You are viewing a plain text version of this content. The canonical link for it is here.
Posted to common-commits@hadoop.apache.org by ni...@apache.org on 2008/03/03 17:44:46 UTC
svn commit: r633166 - in /hadoop/core/trunk: CHANGES.txt
src/contrib/hod/hodlib/RingMaster/idleJobTracker.py
Author: nigel
Date: Mon Mar 3 08:44:44 2008
New Revision: 633166
URL: http://svn.apache.org/viewvc?rev=633166&view=rev
Log:
HADOOP-2847. Ensure idle cluster cleanup works even if the JobTracker becomes unresponsive to RPC calls. Contributed by Hemanth Yamijala.
Modified:
hadoop/core/trunk/CHANGES.txt
hadoop/core/trunk/src/contrib/hod/hodlib/RingMaster/idleJobTracker.py
Modified: hadoop/core/trunk/CHANGES.txt
URL: http://svn.apache.org/viewvc/hadoop/core/trunk/CHANGES.txt?rev=633166&r1=633165&r2=633166&view=diff
==============================================================================
--- hadoop/core/trunk/CHANGES.txt (original)

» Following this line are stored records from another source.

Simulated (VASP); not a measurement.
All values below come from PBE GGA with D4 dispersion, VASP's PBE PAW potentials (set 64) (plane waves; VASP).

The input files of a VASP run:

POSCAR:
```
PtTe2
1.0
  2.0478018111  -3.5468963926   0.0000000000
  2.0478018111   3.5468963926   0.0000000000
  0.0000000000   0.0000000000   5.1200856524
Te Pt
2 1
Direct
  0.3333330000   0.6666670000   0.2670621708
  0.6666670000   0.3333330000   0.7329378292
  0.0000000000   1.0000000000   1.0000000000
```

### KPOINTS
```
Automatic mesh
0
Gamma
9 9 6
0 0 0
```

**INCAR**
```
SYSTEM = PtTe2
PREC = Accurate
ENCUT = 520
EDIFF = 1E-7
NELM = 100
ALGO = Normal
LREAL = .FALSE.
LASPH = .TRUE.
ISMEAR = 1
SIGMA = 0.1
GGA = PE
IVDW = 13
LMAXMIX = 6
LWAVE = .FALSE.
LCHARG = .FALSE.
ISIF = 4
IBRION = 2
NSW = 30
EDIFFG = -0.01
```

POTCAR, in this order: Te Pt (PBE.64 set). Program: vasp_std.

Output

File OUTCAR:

+++ hadoop/core/trunk/CHANGES.txt Mon Mar 3 08:44:44 2008
@@ -216,6 +216,9 @@
HADOOP-2923. Add SequenceFileAsBinaryInputFormat, which was
missed in the commit for HADOOP-2603. (cdouglas via omalley)
+ HADOOP-2847. Ensure idle cluster cleanup works even if the JobTracker
+ becomes unresponsive to RPC calls. (Hemanth Yamijala via nigel)
+
Release 0.16.0 - 2008-02-07
INCOMPATIBLE CHANGES
Modified: hadoop/core/trunk/src/contrib/hod/hodlib/RingMaster/idleJobTracker.py
URL: http://svn.apache.org/viewvc/hadoop/core/trunk/src/contrib/hod/hodlib/RingMaster/idleJobTracker.py?rev=633166&r1=633165&r2=633166&view=diff
==============================================================================
--- hadoop/core/trunk/src/contrib/hod/hodlib/RingMaster/idleJobTracker.py (original)
+++ hadoop/core/trunk/src/contrib/hod/hodlib/RingMaster/idleJobTracker.py Mon Mar 3 08:44:44 2008
@@ -31,6 +31,13 @@
def getStatus(self):
return self.__status
+class HadoopClientException(Exception):
+ """This class represents an exception that is raised when we fail in
+ running the job client."""
+
+ def __init__(self, errorCode):
+ self.errorCode = errorCode
+
class JobTrackerMonitor:
"""This class monitors the JobTracker of an allocated cluster
periodically to detect whether it is idle. If it is found
@@ -134,7 +141,17 @@
def __isIdle(self):
"""This method checks if the JobTracker is idle beyond a certain limit."""
- if self.__getJobCount() == 0:
+ jobCount = 0
+ err = False
+
+ try:
+ jobCount = self.__getJobCount()
+ except HadoopClientException, hce:
+ self.__log.debug('HadoopClientException handled in getting job count. \
+ Error code: %s' % hce.errorCode)
+ err = True
+
+ if (jobCount==0) or err:
if self.__firstIdleTime == 0:
#detecting idleness for the first time
self.__firstIdleTime = time.time()
@@ -145,6 +162,7 @@
else:
# reset idleness time
self.__firstIdleTime = 0
+
return False
def __getJobCount(self):
@@ -164,6 +182,11 @@
match = self.__jobCountRegExp.match(line)
if match:
jobs = int(match.group(1))
+ elif jtStatusCommand.exit_code() == 1:
+ # for now, exit code 1 comes for any exception raised by JobClient. If hadoop gets
+ # to differentiate and give more granular exit codes, we can check for those errors
+ # corresponding to network errors etc.
+ raise HadoopClientException(jtStatusCommand.exit_code())
return jobs
def __isCompatibleHadoopVersion(self, expectedVersion):